In a fascinating exposition of the then and now theme, historians Jim Masselos and Narayani Gupta have put together two albums of Beato's 56 photographs of Delhi from a private collection in Sydney. While Masselos provides the context for Beato's work, interrogating as he says "his reputation as military photographer or the photographs on which the reputation is based" and has taken photographs of the same locales in 1997, well-known historian of Delhi, Narayani Gupta, in "Ways of Seeing" (a la John Berger) analyses how "generations before and after him have seen the city, from visual and verbal descriptions".
While one would have liked to know more about Beato and what brought him to India, Masselos' focus is on reading a photograph as one would a text. Thus his emphasis on how at the time when he was in business, Beato had to take cognisance of the notions surrounding the new art form: photographs had to be realistic - they were to be the middle class option to the much more expensive genre of painting - and picturesque in order to be competitive. A challenge indeed in the ambience of a desolate, destroyed city, singularly bereft of human settlements.
In her all too brief essay, Gupta captures the flavour of the Seven Cities of Delhi. Whether it is Amir Khusro's eulogy, Humayun's dreams of "a magnificent palace" or Fanny Parks and Emily Eden's descriptions before 1857, it was a city worth writing about at length, a place very different from the present-day, where polluting motor vehicles insidiously erode architectural splendours.
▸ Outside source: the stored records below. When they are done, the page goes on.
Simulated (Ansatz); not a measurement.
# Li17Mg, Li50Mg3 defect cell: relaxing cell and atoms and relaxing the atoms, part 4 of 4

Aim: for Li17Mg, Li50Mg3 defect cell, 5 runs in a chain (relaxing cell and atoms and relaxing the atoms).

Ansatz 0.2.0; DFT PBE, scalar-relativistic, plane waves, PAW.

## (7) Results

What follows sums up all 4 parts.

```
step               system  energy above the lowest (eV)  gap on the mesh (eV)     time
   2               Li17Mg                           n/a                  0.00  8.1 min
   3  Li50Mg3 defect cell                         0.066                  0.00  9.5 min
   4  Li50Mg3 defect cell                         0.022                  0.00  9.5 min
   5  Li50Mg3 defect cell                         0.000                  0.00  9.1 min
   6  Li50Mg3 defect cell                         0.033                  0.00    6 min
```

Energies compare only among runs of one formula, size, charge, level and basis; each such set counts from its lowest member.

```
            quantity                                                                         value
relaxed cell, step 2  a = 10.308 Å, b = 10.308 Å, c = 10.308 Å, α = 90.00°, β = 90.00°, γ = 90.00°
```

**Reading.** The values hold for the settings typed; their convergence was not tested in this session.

The main body of the book is sepia photographic reproductions of Beato's works juxtaposed with Masselos' and accompanied by Gupta's succinct descriptions. We learn about pontoon bridges and the principles behind the defence of Delhi as well as view the well-known and those that have all but disappeared: the Custom House Battery, the Saman Burj Palace, houses in Chandni Chowk and so on. Two pictorial maps as end pages help the reader to situate many of these. This elegant book is a welcome addition to the libraries of Delhi buffs, historians of photography, architects or simply those who enjoy looking at archival photographs and reading informed writing about them.